Sunday, June 29, 2008

Boulevard: A Nodding Acquaintance


The spirit of the brain grenade was starting to make its way up my head. My fingers started to smell of nicotine, and my eyes were beginning to blur the lights of the huge lampposts. The sea breeze blew cold, and the gentle sound of the waves against the stones was serenading. Small groups of people—majority of which were indulging in libations—thronged the boulevard with their motorbikes parked before them. A few feet from the spot that my friends and I claimed were a group of girls desperately trying to get wasted- or so it seemed from the manner they passed their shot glass and their constant twirling around to the sound of house music that came from their car, a Ford. To our left was a group of some seven or eight boys graced with one girl, their motorbikes served as chairs for some of them.

Some thirty minutes before the tween hour, on a cold Friday night, I started to allow myself yet another moment of drifting away, so to speak; I swayed my hips and bopped my head to the house music from our right while I listened to my friends' sentiments and in return sharing some of my own. The awareness of our surrounding slowly loosened its grasp on me, and it would turn out to be just another night of getting shitfaced until he approached me.

"Pwede mudagkot, bay?" he said, holding a cigarette in hand.

As what I would usually do in similar situations, I refused the stranger to share the amber of the cigarette that was dying on my lips, so I took out my lighter and handed it to him.

"Thank you," he said with a little awkwardness in his smile, and gave my lighter back.

After what occurs to me now as one abridged chapter of my undying issues being shared to my friends, he approached me again just as I turned to look at his direction.

"Pwede muhuwam na pud sa lighter?" he said, this time with a smile that was evident of slight intoxication and congeniality.

It was this instance that I gathered myself to take a good look at him. He did not look like one of those poster boys you find at the mall. He, in fact, looked a little rugged in shorts and an orange shirt that was just a bit over sized; his hair tousled—but which appealed to me.

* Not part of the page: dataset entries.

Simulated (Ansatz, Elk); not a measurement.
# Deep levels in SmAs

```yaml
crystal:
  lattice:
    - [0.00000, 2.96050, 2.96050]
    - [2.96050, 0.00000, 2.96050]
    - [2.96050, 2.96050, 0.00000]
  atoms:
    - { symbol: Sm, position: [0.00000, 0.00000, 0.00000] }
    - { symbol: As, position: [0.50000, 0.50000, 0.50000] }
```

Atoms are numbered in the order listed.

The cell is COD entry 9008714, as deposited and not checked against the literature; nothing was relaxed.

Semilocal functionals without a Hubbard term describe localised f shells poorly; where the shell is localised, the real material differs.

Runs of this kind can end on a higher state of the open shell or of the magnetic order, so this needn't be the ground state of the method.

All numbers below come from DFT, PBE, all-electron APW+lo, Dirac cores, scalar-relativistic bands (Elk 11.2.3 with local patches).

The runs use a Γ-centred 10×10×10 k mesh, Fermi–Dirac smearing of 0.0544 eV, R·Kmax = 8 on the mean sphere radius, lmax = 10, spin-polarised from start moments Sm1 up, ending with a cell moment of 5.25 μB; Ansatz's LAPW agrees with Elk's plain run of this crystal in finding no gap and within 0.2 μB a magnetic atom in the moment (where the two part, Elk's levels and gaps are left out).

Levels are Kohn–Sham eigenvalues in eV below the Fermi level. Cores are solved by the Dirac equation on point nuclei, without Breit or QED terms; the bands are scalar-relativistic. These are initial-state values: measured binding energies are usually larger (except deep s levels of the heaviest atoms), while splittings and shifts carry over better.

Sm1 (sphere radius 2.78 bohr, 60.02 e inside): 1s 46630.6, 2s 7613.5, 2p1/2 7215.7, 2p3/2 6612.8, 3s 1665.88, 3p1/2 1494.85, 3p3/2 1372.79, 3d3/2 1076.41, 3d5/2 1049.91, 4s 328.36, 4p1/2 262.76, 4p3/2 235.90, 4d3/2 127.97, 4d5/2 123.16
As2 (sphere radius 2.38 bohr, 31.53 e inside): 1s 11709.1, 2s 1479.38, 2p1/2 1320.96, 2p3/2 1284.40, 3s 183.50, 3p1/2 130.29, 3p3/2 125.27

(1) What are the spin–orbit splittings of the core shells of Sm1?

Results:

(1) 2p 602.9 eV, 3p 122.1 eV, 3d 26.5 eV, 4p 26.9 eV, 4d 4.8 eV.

After saying 'thank you' and handing back my lighter, it seemed he was about to turn away when he said, "Ila-ila sa ta," stretched out his hand, "Long."

I gave my name and shook it with as much brisk as I could muster. He smiled; I smiled back coyly, when all the while I was trying to fight a huge grin from showing. After I introduced my friend, he asked where I lived and he in turn said where he was from. He left, leaving what must have appeared to be a clown smile on my face.

In between gulping copious amounts of beer and making my mouth a temporary chimney, I was hoping he would come back and borrow my lighter if having a conversation was out of the possibility. After we were done drinking, we decided to leave. And there was not a chance he could even give a nod of goodbye. I was not at all disappointed, though. I have come across similar bridges and I knew all too well that guys—even if they get pass their pride into introducing themselves—would never cross the line between being casual and being friendly. I was sober enough to realize it. It was just a nodding acquaintance—that I was sure of. So we started to drive home, taking a detour upon deciding that we take a swim buck naked to wash off drunkenness. It seemed too late so we ditched the plan; I talked my friends into going back to the boulevard, somewhat hoping that I would at least get to see enough of him to be able to make a vivid image for a dream.

By the time we got to the boulevard, they appeared to be discussing on whether it was about time to call it a night—some of them have already turned their engine on. I quickly got off the motorbike and sat on the pavement. A few seconds later, I saw him approaching from the corner of my eye. He sat beside me and smiled. My friends acted on the hint and excused themselves to buy cigarettes.

"Hi," he said, and smoked his cigarette.

"Hello," I replied with a huge grin I had been trying to hide from him earlier. What the hell.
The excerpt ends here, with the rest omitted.